Town of Hilton Head director of public projects and facilities Scott Liggett said he completed an initial assessment of the town's beaches Monday morning, find three areas that primarily stood out with moderate to severe erosion: North Forest Beach, the northern parts of Palmetto Dunes, and Port Royal Plantation's shoreline along Port Royal Sound.

In certain areas like North Forest Beach, the dunes have been scarped, leaving a steep slope up to the full height of the dune, he said. In other areas, private walkways to the beach dropped between two and four feet from erosion.

Liggett said the town would continue to monitor erosion, but said it was too early to say whether an emergency response is needed.

Coincidentally, the town recently started the process of awarding a beach renourishment contract; bidding on the contract began Wednesday. Liggett said the response to the erosion may just be implemented in the new contract.

He added that the erosion seen over the weekend was a likely sign that the previous renourishment was reaching the end of its lifespan.

"It reinforces the path we are on to rebuild the beaches," he said.

Sunday morning footage shows overnight washover of Port Royal Sound into the marsh at the sand spit to Pine Island at Dolphin Head in Hilton Head Plantation.


Other than some standing water in low areas, Beaufort appears to have been spared any significant effects of the rain and unusual tides.
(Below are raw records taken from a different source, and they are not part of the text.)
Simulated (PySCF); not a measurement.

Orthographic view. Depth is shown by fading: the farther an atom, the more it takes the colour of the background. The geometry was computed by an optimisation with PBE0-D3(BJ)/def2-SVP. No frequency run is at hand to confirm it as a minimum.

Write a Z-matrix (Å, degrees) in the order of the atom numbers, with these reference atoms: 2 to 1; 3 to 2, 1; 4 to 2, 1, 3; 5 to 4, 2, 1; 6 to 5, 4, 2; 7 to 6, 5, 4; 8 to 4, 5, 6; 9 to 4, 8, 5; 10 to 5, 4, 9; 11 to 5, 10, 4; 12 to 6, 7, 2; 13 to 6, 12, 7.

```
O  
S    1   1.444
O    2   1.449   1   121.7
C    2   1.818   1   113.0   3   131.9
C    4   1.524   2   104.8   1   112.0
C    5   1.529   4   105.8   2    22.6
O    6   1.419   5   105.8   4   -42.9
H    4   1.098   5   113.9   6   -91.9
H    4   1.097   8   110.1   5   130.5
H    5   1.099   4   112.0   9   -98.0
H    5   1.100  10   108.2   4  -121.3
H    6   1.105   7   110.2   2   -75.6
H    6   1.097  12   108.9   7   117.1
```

Public works director Lamar Taylor said the department received no calls during the weekend about anyone affected by flooding. Crews worked last week ensuring drains were open and pipes clear and monitored drainage conditions during the weekend, he said.

"Obviously we had some high water in low areas, which we can't control, because of the tide," Taylor said. "But nothing has really impacted folks that they felt threatened."


Town officials prepped their stormwater system to allow for anticipated extra volume, town manager Van Willis said, but otherwise little out of the ordinary.

"This is good because it allows a mixing of salt with the freshwater, which helps get rid of some of the growth that can choke a (retention) pond," Willis said in an email.

The parking lot off of 11th Street by the town's shrimp docks had to be pumped over the weekend.

Willis said the area's sandy soil allows the town to drain quickly.


The phones at the Hunting Island State Park office stayed busy Monday as employees updated visitors on conditions and processed campers' refunds after high tides and heavy rains pummeled the island.

The park has standing water throughout and sustained beach erosion, park manager Daniel Gambrell said. Erosion began with the unusually high tides during the last week and continued with the heavy rains, Gambrell said.

He said park officials won't know the extent of the damage until water recedes and there is time to assess.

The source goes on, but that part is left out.